New Neural Network Model Puts All Objects Into Focus

In images, almost always the main objects within the depth-of-field are in focus and all other objects including the background are blurred, at least to some extent. This happens due to the natural limitations of optical lenses and it is a difficult task to produce an image with all objects in focus.

To tackle exactly this problem, researchers from the University of Science and Technology Beijing and the Norwegian University of Science and Technology proposed a new deep neural network that fuses a set of different images and produces a single, all-in-focus image. Their network called Gradient Aware Cascade Network (GACN) simultaneously generates a fused image as a result of end-to-end training. In addition to the novel network, researchers also proposed a novel loss function that is supposed to “preserve” the gradient information in the output image.

The complex proposed architecture consists of two main paths: the feature extraction path and the decision path. The feature extraction part of the model tries to extract multi-scale features from each of the sets of images and uses dense connections to fuse the output of each layer to the other layers. Researchers do not employ pooling layers in the feature extraction network in order to avoid loss of details. Then, from the extracted features, researchers compute multi-scale activity level maps for each scale. These concatenated paths are given to the decision path module, which is responsible for deciding which parts of which images should be fused.

The decision path module calculates a so-called decision map, which basically tells which pixels from which image is more clear than the rest of its correspondents. This decision map is iteratively updated and boundaries are smoothed applying some threshold operations on the initial decision maps. In the end, the initial decision map is fused with a smoothed decision map to generate the fused output using the source images.

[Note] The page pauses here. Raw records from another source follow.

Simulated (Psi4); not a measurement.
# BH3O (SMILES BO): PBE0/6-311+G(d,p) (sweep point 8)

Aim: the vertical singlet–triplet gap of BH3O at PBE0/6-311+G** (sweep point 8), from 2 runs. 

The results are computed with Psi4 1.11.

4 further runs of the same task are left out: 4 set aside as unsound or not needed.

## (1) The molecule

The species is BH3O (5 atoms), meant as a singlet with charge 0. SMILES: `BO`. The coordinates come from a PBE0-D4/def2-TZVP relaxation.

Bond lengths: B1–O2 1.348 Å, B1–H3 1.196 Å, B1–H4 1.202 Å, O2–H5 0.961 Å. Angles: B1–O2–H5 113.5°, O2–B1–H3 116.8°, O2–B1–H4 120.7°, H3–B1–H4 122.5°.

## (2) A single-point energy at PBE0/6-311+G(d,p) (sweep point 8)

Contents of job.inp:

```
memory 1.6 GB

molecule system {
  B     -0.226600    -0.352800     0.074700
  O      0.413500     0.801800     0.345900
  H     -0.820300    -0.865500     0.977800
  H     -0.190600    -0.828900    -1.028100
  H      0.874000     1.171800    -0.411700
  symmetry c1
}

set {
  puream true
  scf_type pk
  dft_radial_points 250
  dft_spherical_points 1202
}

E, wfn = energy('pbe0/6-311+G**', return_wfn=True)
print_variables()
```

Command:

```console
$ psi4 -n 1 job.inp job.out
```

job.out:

Researchers conducted extensive experiments comparing the proposed method with recent state-of-the-art image fusion methods. For the training and experimentation, researchers generated a multi-source image dataset from the popular MS-COCO dataset. According to researchers, the experiments showed that the method is able to successfully fuse an all-in-focus image and increase the image quality over existing baselines, while at the same time improving the implementation efficiency.

The paper was published on arxiv. Researchers open-sourced the implementation of GACN network and it can be found on Github.